Regex is one of the more complicated modules that you can use in python. Once you have learnt it though you can use it many different programming languages, so its a useful tool for using with strings.
So first to use regex you must import it
import re
This loads the module for us to use.
Regex is a module designed to make strings easy to manipulate and is often used to check for correct input.
For example
r = raw_input("Please enter an email address")
But how do you know without complicated checking that they have entered the right format of something@something.com? Well to check this normally we would need to index the '@' symbol, as well as make sure they had the right words (.com) and that it was all in the right order.
But with regex we can work this out in one line... that is after working out the regex string.
So lets start on the email..
First we have to understand what an email needs in it:
- A Beginning (xxxx@mail.com)
- The '@' sign
- a domain (mail@xxx.com)
- and a .com (we are not going to make it for .orgs/anything else)
So lets start (please see below for explanation of symbols)
import re
#Lets make a fake email...
email = 'bogusemail123@sillymail.com'
#to make a re pattern we use a string
pattern = "^[A-Za-z0-9.]+@[A-Za-z0-9.]+.com$"
#now we check if it matches
re.findall(pattern, email)
#Yes! it does
#It returns ["bogusemail123@sillymail.com"]
#lets try some other addresses
re.findall(pattern,"@sillymail.com")
#returns []
re.findall(pattern,"bogusemail123@sillymail"
#returns []
So this is a relatively simple example but you can easily see how it can save you time in checking that a user has inputted the correct things as well as searching for things in a string..
Now to explain what "^[A-Za-z0-9.]+@[A-Za-z0-9.]+.com$" means
- ^ --> means that the pattern starts at the start of the string, this means that "Hello bogusmail123@sillymail.com" will not work
- [A-Za-z0-9.] --> This is called a range, it means that anything inside that range will match the string, so and letter of A-z or a-z as well as numbers 0-9 and a dot. This means that you do not get emails with other forms of punctuation in them.

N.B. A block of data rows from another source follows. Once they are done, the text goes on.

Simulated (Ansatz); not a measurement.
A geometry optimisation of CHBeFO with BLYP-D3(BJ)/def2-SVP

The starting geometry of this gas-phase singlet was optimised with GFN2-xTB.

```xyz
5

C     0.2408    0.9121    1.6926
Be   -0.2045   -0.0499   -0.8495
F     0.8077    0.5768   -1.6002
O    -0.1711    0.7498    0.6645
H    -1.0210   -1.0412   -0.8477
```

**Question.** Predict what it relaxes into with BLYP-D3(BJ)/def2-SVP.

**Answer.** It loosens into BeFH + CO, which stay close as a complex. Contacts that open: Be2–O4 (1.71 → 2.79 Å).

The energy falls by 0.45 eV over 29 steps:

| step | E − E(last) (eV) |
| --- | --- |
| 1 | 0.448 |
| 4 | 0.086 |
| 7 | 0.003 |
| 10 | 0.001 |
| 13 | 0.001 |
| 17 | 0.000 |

- + --> This does not mean plus, or anything like that, rather it means that whatever came before it needs to be in the string one time or more. In this case the thing before was our range, so what it means is that we need at least one letter/number/dot or more to have the string match
- @ --> For a match where you want it to match a character exactly you just put the character in the string in the place it is meant to be
- [A-Za-z0-9.]+ --> Just another range like we had before, with a '+' sign to mean it need one or more things in the range
- .com$ --> Then we put in exactly what we want at the end of the email address ('.com') and make sure it is at the end of the string with the dollar symbol.
Then to check that our string matches we use re.findall(regexpatter, string)
That lists all of the strings that match, in our case it should only come back with either a list with one email address or nothing at all if the input was incorrect.
This will not get all email addresses its just a simple example designed to show people the possibilities of the regex module.
If you want to extend yourself in this, try making it so that is accepts .org/.net/com.au etc.
Hope you enjoyed the tutorial and learnt something :)